This Strange New Map Of ‘Dark Matter’ Proves Einstein Was Right, Say Scientists

0

Scientists using a telescope in Chile have produced groundbreaking new map of “dark matter” in 25% of the night sky that they say supports Albert Einstein’s theory of general relativity.

Although dark matter is invisible—emitting no light or energy, and so undetectable using telescopes—scientists using the Atacama Cosmology Telescope in Chile have been able to construct this map, above, which is hundreds of millions of light years across.

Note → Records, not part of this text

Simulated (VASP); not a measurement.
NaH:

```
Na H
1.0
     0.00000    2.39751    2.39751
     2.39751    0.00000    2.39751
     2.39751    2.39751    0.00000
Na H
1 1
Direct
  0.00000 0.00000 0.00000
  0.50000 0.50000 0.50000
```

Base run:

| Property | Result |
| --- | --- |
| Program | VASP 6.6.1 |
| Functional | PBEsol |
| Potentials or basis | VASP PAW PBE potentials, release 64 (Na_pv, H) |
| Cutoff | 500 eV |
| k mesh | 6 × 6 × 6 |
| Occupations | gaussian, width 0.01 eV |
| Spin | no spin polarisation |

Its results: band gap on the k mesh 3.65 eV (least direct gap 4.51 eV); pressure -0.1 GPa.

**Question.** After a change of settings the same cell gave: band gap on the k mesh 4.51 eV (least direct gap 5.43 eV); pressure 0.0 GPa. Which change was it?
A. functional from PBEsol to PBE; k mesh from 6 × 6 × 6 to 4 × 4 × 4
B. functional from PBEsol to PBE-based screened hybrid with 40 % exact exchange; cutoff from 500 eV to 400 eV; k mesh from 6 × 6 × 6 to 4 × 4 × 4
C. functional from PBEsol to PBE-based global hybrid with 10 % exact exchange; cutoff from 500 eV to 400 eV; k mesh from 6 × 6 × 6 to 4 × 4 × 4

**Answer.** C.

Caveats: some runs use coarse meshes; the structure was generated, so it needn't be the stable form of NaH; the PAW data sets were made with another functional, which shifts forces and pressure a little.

Its orange regions indicate where there is more mass and purple where there’s less mass. White is merely light reflecting off dust in the Milky Way galaxy, which is known as zodiacal light.

What is ‘dark matter?’

Dark matter is made from particles that are invisible, absorbing, reflecting or emitting no light or energy, according to NASA, so it’s undetectable directly. It’s therefore hypothetical, though it’s existence can be inferred by its effect on other things. Dark matter is thought to account for about 85% of matter in the universe and is thought only to interact with gravity.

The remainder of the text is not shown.